NEW YORK--(BUSINESS WIRE)--SDCL EDGE Acquisition Corporation (the “Company”) (NYSE: SEDA.U), a newly formed special purpose acquisition company, today announced that the underwriters of its previously announced initial public offering of units consisting of one Class A ordinary share of the Company, par value $0.0001 per share (the “Class A Ordinary Shares”), and one-half of one redeemable warrant of the Company (each, a “Warrant”), each whole Warrant entitling the holder thereof to purchase one Class A Ordinary Share for $11.50 per share (following the later of 30 days after the completion of the Company's initial business combination and 12 months from the closing of the Company's initial public offering), exercised their option to purchase an additional 2,495,246 units at the public offering price of $10.00 per unit, resulting in additional gross proceeds of approximately $24,952,460.
After giving effect to this partial exercise of the overallotment option, the total number of units sold in the public offering increased to 19,995,246 units. On November 16, 2021, simultaneously with the underwriters’ exercise of the overallotment option, the Company consummated a private sale of an additional 748,574 private placement warrants to SDCL EDGE Sponsor LLC, the sponsor (598,860 private placement warrants), Seaside Holdings (Nominee) Limited (74,857 private placement warrants), and Sustainable Investors Fund, LP (74,857 private placement warrants), at a purchase price of $1.00 per private placement warrant, generating gross proceeds of $748,574.

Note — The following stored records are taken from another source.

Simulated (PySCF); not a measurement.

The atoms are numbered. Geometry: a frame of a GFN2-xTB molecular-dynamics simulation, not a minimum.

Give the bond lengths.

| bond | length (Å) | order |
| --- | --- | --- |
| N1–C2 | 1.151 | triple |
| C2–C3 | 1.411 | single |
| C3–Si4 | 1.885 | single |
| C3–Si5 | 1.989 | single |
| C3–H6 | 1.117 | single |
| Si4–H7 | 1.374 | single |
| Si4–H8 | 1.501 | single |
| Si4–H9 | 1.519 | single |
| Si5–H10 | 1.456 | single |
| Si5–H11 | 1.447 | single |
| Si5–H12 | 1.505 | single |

Goldman Sachs & Co. LLC and BofA Securities, Inc. are acting as joint book-running managers for this offering.
Copies of the final prospectus related to the initial offering by the Company may be obtained for free by visiting Edgar on the website of the Securities and Exchange Commission (“SEC”) at www.sec.gov or from Goldman Sachs & Co. LLC, 200 West Street, New York, NY 10282, Attn: Prospectus Department, by telephone at 866-471-2526, facsimile at 212-902-9316 or by emailing firstname.lastname@example.org or BofA Securities, Inc., NC1-004-03-43, Attn: Prospectus Department, at 200 North College Street, 3rd Floor, Charlotte, NC 28255-0001 or by email at email@example.com.
A registration statement relating to the securities was filed with, and declared effective by, the SEC. This press release shall not constitute an offer to sell or the solicitation of an offer to buy, nor shall there be any sale of these securities in any state or jurisdiction in which such offer, solicitation or sale would be unlawful prior to registration or qualification under the securities laws of any such state or jurisdiction.
About SDCL EDGE Acquisition Corporation
SDCL EDGE Acquisition Corporation is a blank check company formed for the purpose of effecting a merger, capital stock exchange, asset acquisition, stock purchase, reorganization or similar business combination with one or more businesses. The Company intends to focus on opportunities created by the rapid shift towards energy efficient and decentralized energy solutions for a lower carbon economy and, in particular, for the built environment and transport sectors.
This press release includes certain forward-looking statements within the meaning of the Private Securities Litigation Reform Act of 1995, including statements relating to the use of proceeds from the Company's initial public offering and the listing on NYSE of the shares and warrants underlying the units. These forward-looking statements involve many risks and uncertainties that could cause actual results to differ materially from those expressed or implied by such statements, including, without limitation, general market conditions. These forward-looking statements speak only as of the date of this press release, and the Company expressly disclaims any obligation or undertaking to disseminate any updates or revisions to any forward-looking statement contained herein to reflect any change in the expectations of the Company with regard thereto or any change in events, conditions or circumstances on which any such statement is based. Forward-looking statements are subject to numerous conditions, many of which are beyond the control of the Company, including those set forth in the "Risk Factors section" of the prospectus related to the Company’s initial public offering.